The Vicarage about 1920 [X21/758/3]
The Vicarage about 1920 [X21/758/3]

The first mention of a vicarage at Husborne Crawley is in an inventory of church property in the archdeaconry of 1607 [ABE1]. The building comprised four bays, all chambered and boarded, in other words, each with a ground and first floor. The building was built of timber (probably meaning that it was half-timbered with plaster infill) and had a tiled roof. The vicarage stood between lands of Robert Thompson on the north and south, abutted north-west onto the churchyard and south on a close belonging to the vicarage. This would suggest that the 19th century vicarage is built on approximately the same site as its predecessor.
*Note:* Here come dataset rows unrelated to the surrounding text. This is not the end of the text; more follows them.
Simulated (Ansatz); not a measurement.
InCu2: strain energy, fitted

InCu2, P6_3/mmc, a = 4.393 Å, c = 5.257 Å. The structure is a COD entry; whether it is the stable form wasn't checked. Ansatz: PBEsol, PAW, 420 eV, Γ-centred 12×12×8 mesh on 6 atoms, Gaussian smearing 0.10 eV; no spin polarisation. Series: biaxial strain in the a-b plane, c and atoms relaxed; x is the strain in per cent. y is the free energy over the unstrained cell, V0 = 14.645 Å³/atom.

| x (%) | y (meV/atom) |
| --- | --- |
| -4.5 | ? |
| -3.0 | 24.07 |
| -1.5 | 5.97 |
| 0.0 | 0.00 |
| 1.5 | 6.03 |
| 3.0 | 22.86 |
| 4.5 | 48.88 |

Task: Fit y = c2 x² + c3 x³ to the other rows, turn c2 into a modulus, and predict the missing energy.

The ground floor rooms comprised a hall, a parlour, a kitchen and a buttery as well as a "little room at the south end". A chamber on the first floor lay above each of these rooms. Outside stood a timber and thatched barn with three bays.

Volume 81 published by the Bedfordshire Historical Records Society (2002) is devoted to returns made during episcopal visitations to the county by the Bishop of Lincoln in the early 18th century, edited by former County Archivist Patricia Bell. In 1706 and 1709 the return noted that the incumbent did not live in the parish which was served by a curate. One of the reasons for this was probably the state of the vicarage. In an archdeaconry survey of 1707 the building, no doubt the same as a hundred years before, was imply described as "very much decayed" [ABEii (II 490)]. In 1709 there was a petition to sell the buildings materials of the "ruinous vicarage" [ABF3/115].

In 1717 Rev. Thomas Wilkinson wrote: "I do not Personally reside upon my Cure, there being no Parsonage House nor a convenient place to board at in the Parish".

It seems that Husborne Crawley went without a vicarage for at least 150 years. No doubt in that time the curates and vicars lived in Ridgmont. This probably helps to explain why nonconformity, both Baptists and later Primitive Methodists took such a hold in the parish. Eventually the Duke of Bedford erected a new vicarage in 1851. The bills for the building dating from 1851 to 1853 are held at Bedfordshire and Luton Archives and Records Service in the Russell (Dukes of Bedford) archive [RBox(vouchers)402].

The Rating and Valuation Act 1925 specified that every building and piece of land in the country was to be assessed to determine its rateable value.  The valuer visiting the vicarage [DV1/C53/90] found that it lay in just under a quarter of an acre. It comprised a hall, three reception rooms, a kitchen, a scullery with a cellar beneath, five bedrooms and a bathroom with hot and cold water. A traphouse, a stable used as a shed and a wood shed all lay outside. Water was laid on but there was no electricity, lighting being by oil lamps. Sanitation was to a cesspool.

Sadly Bedfordshire and Luton Archives and Records Service currently [2012] has no material on the vicarage in the Husborne Crawley parish archive [P49]. The Diocesan Yearbook for 1975/76 gives Rev. Naylor as Vicar of Husborne Crawley and his address as Husborne Crawley Vicarage. The next yearbook, 1976/77 gives the Rector of Aspley Guise, Rev. Hardy (later Bishop of Lincoln) as being in charge of both Husborne Crawley and Ridgmont. He officially held the three parishes in plurality from 1980. This suggests that the vicarage was sold in 1977 or later. It is now a private house called, appropriately, The Old Vicarage.